Pew survey: Egyptians tend to be among the least satisfied with every aspect of life asked about.
Egyptians are one of the most dissatisfied populations with the current life situation and one of the least hopeful for the future.

A recent survey by Pew Research Center analyzed life satisfaction in advanced, emerging and developing economies in 2014 comparing it to the levels of 2007.

Life satisfaction in the Middle East declined sharply between 2007 and 2014 especially in Egypt and Jordan. The report explains this by the political and social turmoil in the region.

To measure the well being of the people, the survey used the "Cantril Ladder Question" that asks respondents rank on a scale from 0 to 10 where they stand on the ladder of life; 31% of Egyptians placed themselves on the bottom of the ladder.

When asked to compare past and present, people in the Middle East said they see less progress. 4 in every 10 in Egypt, Tunisia and the Palestinian territories said their life is worse today than 5 years ago. Egypt recorded the lowest level of people who said they saw progress (only 32%) and the percentage of Egyptians who placed themselves high on the ladder dropped 14 percent from 2007.

Middle Easterners were also the least hopeful about the future. Egyptians were among the most likely to say their life will worsen in the next 5 years.
Generally, the economic status is widely considered a main reason of happiness as richer populations usually report being happier. Middle Easterners were mostly dissatisfied with different material aspects of their lives including jobs and income. Again, Egyptians came on top of them.

"Across all 33 emerging and developing countries, Egyptians tend to be among the least satisfied with every aspect of life asked about" the report stated.

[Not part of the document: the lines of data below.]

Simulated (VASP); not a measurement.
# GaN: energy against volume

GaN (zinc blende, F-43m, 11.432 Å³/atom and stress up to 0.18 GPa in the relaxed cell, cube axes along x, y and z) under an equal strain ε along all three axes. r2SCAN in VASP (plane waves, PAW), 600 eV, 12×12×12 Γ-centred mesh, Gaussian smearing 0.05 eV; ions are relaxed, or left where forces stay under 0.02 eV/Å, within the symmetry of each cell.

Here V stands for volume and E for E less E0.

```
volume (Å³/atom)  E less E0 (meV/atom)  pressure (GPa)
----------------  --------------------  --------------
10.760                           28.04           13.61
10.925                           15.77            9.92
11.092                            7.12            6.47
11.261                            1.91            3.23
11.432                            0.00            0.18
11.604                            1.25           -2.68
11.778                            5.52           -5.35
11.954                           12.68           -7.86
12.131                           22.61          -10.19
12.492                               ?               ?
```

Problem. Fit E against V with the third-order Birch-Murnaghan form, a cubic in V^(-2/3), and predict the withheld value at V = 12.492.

People in the Middle East are mostly satisfied more with social aspects like personal life and health; Egyptians were split between religious life and health (49% each).

Respondents pointed to their health, children's education and being safe from crime as key essentials in life, with financial security following closely. In Egypt safety from crime was prioritized over health.

The survey was conducted in 43 countries and covered 47,643 respondents. The general outcome was that the gap in life satisfaction between advanced and emerging economies is closing, largely because of Asian nations. China, Indonesia and Malaysia recorded more life satisfaction and they were the most optimistic about the future.